Labour have unveiled new immigration targeting individuals and entities involved in facilitating unlawful entry into the UK.
Those sanctioned will face asset freezes, exclusion from the UK financial system, and travel bans to British territories.
Illegal Channel crossings have reached record highs in 2025, with approximately 23,000 illegal migrants having made the journey across the Channel since January, the highest figure ever recorded.
Since Labour came to power, a total of 46,000 crossings have been documented. In the first quarter of 2025, 6,642 migrants arrived via small boats, yet only 482 were removed, representing just five per cent of arrivals.
Minister of State for Europe, North America and Overseas Territories, Stephen Doughty, commented: “Our new sanctions regime will target the gangs profiting from the vile trade in people smuggling, human trafficking, and organised immigration crime
“It will enhance our ability to prevent, combat, deter, and disrupt dangerous irregular migration and hold perpetrators accountable. This will be a global regime, expanding our reach to target individuals and entities facilitating these journeys.”
Despite Labour’s commitment to reducing the reliance on hotel accommodation for asylum seekers, recent figures suggest limited progress.
As of 31 March, 32,345 asylum seekers were being housed in hotels, an increase from 29,585 in June 2024, when the Conservative government left office.
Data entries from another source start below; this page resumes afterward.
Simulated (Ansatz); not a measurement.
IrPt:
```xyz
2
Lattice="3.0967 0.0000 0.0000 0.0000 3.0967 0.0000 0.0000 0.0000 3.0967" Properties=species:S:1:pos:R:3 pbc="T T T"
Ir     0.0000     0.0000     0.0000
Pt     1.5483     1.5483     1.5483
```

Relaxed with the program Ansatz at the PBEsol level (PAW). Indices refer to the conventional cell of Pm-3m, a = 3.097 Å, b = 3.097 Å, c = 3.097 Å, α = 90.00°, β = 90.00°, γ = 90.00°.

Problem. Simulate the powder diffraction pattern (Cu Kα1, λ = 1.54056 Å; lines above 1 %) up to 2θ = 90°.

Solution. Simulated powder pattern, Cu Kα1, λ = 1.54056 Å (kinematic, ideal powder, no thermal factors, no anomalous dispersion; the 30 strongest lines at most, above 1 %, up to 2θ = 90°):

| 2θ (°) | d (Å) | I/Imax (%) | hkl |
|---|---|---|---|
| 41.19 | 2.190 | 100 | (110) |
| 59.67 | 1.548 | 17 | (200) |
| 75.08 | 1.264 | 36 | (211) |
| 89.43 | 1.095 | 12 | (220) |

The scheme continues to cost the taxpayer around £1 billion a year. Chancellor Reeves is keen to cut this, saying in a statement last month: “Funding that I have provided today, including from the Transformation Fund, will cut the asylum backlog, hear more appeal cases, and return people who have no right to be here”.
Despite this pledge, the data indicates that Labour has yet to reverse the trend or improve significantly on the record of the previous government.
The aim is to disrupt the financial networks and resources that enable organised immigration groups and weaken their ability to support Channel crossings.
Opposing the plan, Shadow Home Secretary, Chris Philp, said: “The truth is you don’t stop the Channel crossings by freezing a few bank accounts in Baghdad or slapping a travel ban on a dinghy dealer in Damascus.
“Swathes of young men are arriving daily, in boats bought online, guided by traffickers who laugh at our laws and cash in on our weakness”.
Other leading politicians are sseptical of mass deportation attempts, Reform UK leader, Nigel Farage voiced similar concerns last summer, calling crackdowns a “political impossibility”.
Labour’s landmark sanctions signal a shift in rhetoric on illegal immigration, but questions remain over their practical impact. With record crossings and limited removals, critics argue that tougher words must now be matched by results.